One of the research projects will look at how gender equality is cultivated in schools laif/Mischa Keijser

A major national research programme aimed at pinpointing why gender inequality persists in Switzerland has begun.

The issue will be examined by 21 different research projects across the country, and is due to be completed by the end of 2013.







The launch of the National Research Programme 60 (NRP 60) – “Equality between men and women” – this year coincides with the 40th anniversary of women gaining the right to vote in Switzerland, and the 30th anniversary of the article on equality being included in the Swiss constitution.  

“Indeed, it’s a special year, which adds prestige to this undertaking,” noted René Levy of the programme’s coordinating committee.

Men and women still don’t have equal opportunities in the workplace, in education and in family life, despite 25 years of equality policy. The programme aims to find out where government policies are falling short in those three domains.

Levy said the programme’s 21 projects are “relatively representative” and cover the most important questions about equality.

Clarification

They range from equality within the fields of agriculture and engineering to exploring whether various cantons’ family policy is gender-sensitive. An original list of 119 research paths was whittled down to 21 based on their potential for yielding scientific criteria.

Some fields are lacking, Levy admits, such as an examination of various judicial aspects.

By the programme’s conclusion, he hopes certain problems will become clearer and progress will be made in countering them. But it will not solve problems, he cautions.

The empirical data gathered will be used as a guide for “sustainable” gender policies of the future.

Farinaz Fassa and Chiara Storari, in charge of a project on what schools teach about gender equality, noted that scientific facts were needed in order to have an “objective” view of the situation.

They note that the research process itself will also develop relationships between stakeholders involved in the educational field, remove “blockages” at institutional and individual levels and help in forming policies that can lead to improvements.

“Perceived need”

Yvonne Riaño, of Bern University is among the coordinators of a project on work inequalities related to gender and ethnicity. She said there have been virtually no empirical studies done in this particular field yet in Switzerland.

She said numbers showed that migrant women from non-European countries have less favourable positions in the labour market and work in jobs for which they are overqualified. They tend to be unemployed more than women from EU countries or Swiss women.

“We don’t have an integrated view on how women of different ethnicities do in the labour market. That’s one of the reasons why I think our project was accepted, because this is something new for Switzerland,” she said. 

“In the end we intend to get to policies that address a variety of situations and aren’t fragmented, as they are at the moment.”

“National research programmes are the result of a political process and they emerge because there is a perceived need by some politicians of problems that have to be addressed in society,” she added.

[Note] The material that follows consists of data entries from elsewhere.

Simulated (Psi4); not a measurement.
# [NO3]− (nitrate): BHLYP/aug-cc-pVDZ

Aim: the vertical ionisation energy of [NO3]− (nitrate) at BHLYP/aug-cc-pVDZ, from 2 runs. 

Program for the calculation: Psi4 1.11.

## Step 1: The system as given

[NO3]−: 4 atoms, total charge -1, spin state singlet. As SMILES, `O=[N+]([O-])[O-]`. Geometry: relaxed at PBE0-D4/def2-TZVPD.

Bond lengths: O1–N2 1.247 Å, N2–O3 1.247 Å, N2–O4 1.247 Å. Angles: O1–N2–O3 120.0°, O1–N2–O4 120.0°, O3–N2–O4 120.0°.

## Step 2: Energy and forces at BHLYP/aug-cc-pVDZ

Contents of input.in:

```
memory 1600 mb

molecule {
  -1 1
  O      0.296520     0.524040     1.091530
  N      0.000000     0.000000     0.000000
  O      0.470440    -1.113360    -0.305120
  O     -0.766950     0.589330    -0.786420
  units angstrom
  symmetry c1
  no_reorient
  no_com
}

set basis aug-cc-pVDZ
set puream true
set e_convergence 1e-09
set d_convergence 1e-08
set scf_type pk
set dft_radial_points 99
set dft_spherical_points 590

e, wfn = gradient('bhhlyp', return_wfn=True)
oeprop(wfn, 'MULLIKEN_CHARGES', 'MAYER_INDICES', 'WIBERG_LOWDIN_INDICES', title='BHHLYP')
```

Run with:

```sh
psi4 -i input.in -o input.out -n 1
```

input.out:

While a previous programme, NRP 35, has also looked at gender inequalities, Riaño noted that through the new programme, politicians were hoping to move beyond the status quo and “develop programmes and policies which can help reduce gender inequality”.

National Research Programmes (NRP) are carried out under the auspices of the Swiss National Science Foundation.

The topics are selected by the Swiss government.

Their purpose is to provide scientifically substantiated solutions to problems of national importance.

NRP 60, “Equality between men and women”, will receive SFr8 million ($8.4 million).

It includes interdisciplinary research in sociological, political, economic, psychological and education spheres. The findings will be used to inform the development of a sustainable gender equality policy.

It is divided into three areas: work and organisations; education and careers; and family.